One Step Forward, One Step Back for DADT Repeal

 

At bases around the world, the military has already begun training service members to tolerate gay and lesbian colleagues’ displays of affection, and to lay off the “gay bar” jokes…and yet this week, it still barred a standout former Army cadet from rejoining the ranks, because her lesbianism breaks the existing rules. The developments show how current and aspiring LGBT service members can continue to expect uneven treatment until Pentagon leaders dot the i’s and cross the t’s on a policy change that’s already sailed through Congress.

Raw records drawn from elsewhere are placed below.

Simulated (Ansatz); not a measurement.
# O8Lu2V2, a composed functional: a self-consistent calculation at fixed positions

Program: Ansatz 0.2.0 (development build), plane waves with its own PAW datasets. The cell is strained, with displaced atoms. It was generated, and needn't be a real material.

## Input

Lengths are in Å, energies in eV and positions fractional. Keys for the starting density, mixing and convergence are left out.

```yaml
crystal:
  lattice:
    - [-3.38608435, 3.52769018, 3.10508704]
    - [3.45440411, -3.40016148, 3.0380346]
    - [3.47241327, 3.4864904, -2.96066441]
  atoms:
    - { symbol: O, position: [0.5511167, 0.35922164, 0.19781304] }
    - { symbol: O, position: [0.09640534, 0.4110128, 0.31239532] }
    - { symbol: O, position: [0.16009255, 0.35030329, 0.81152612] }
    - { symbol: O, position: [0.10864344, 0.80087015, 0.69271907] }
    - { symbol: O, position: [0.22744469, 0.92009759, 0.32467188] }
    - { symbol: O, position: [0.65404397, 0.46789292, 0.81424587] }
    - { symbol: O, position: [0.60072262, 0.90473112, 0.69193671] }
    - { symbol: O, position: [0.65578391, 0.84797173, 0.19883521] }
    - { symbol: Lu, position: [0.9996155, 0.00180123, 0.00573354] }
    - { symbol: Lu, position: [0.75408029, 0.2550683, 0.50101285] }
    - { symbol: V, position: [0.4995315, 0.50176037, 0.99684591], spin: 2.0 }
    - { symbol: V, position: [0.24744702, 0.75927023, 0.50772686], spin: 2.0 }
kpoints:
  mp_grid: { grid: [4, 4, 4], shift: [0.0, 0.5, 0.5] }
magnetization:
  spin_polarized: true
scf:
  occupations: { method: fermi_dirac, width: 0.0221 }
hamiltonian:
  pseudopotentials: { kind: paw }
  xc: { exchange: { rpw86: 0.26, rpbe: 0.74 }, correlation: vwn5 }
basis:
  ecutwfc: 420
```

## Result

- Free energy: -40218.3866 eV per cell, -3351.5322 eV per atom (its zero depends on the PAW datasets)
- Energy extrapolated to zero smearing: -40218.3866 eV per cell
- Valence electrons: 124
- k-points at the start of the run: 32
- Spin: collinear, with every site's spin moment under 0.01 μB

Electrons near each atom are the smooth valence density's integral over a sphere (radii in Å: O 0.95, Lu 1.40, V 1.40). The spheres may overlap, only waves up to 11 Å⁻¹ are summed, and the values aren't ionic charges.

Advances are being made, sort of. The AP notes that, since March, thousands of troops have already undergone instruction on how to work congenially with gay colleagues:

If a Marine spots two men in his battalion kissing off-duty at a shopping mall, he should react as if he were seeing a man and woman. If he turns on the television news to see a fellow Marine dressed as a civilian and marching in a parade with a banner that reads, “Support Gays and Lesbians in the Military!” he should accept it as a free right of expression.

The Marines are also reminding their charges that they’re still entitled to think homosexuality is wrong; they just can’t impose that dictum on their brothers and sisters in uniform. “These changes are about policy,” their guidebook states. “The policy is about adherence to orders and behavior, and not about beliefs.”

And yet, the case of Cadet Katie Miller—which may be familiar to Mother Jones readers—shows that the policy is in limbo, and out service members are still out of luck in the foreseeable future.

Last summer, exasperated with the military’s Don’t Ask Don’t Tell policy, Miller came out as a lesbian, resigned her US Military Academy appointment, and transferred to Yale. “I intend for my resignation to offer a concrete example of the consequences of a failed law and social policy,” she wrote. And she made it clear that once DADT was dead, she’d happily rejoin the service. Congress repealed the 1993 policy late last year, and Miller applied for readmission to West Point. Campus officials confirmed this week that she’d been rejected.

It’s not that the Army didn’t want Miller in uniform—given her record of achievements in two years at West Point, (ninth in her class of 1,100, top-notch athlete, peer leader), who wouldn’t? It’s just that gays still can’t serve openly until the military’s brass announce that their Don’t Ask Don’t Tell repeal process is done:

“While at the academy Ms. Miller remained in good standing and had done exceptionally well academically, militarily and physically,” said Lt. Col. Sherri Reed, director of public affairs at West Point. “The choice to seek re-admission is available to her once the repeal process is completed.”

So when will that be?

It’s supposed to be a done deal 60 days after the president and senior defense advisers certify that the repeal won’t hurt troops’ ability to fight. It could go into full effect by late summer or early fall, by some estimates…Servicemembers United recently installed on its website a countdown clock marking the time elapsed since President Obama signed the repeal.

West Point couldn’t really have been expected to rule differently on Miller’s application, given the constraints of the current policy. But until the military bureaucracy reacquaints itself with the 21st century—and it congressional mandate—soldiers, sailors, Marines, and airmen will be stuck in a bizarro loop where gay smooches are to be tolerated, but high-performing gay colleagues are nowhere to be found.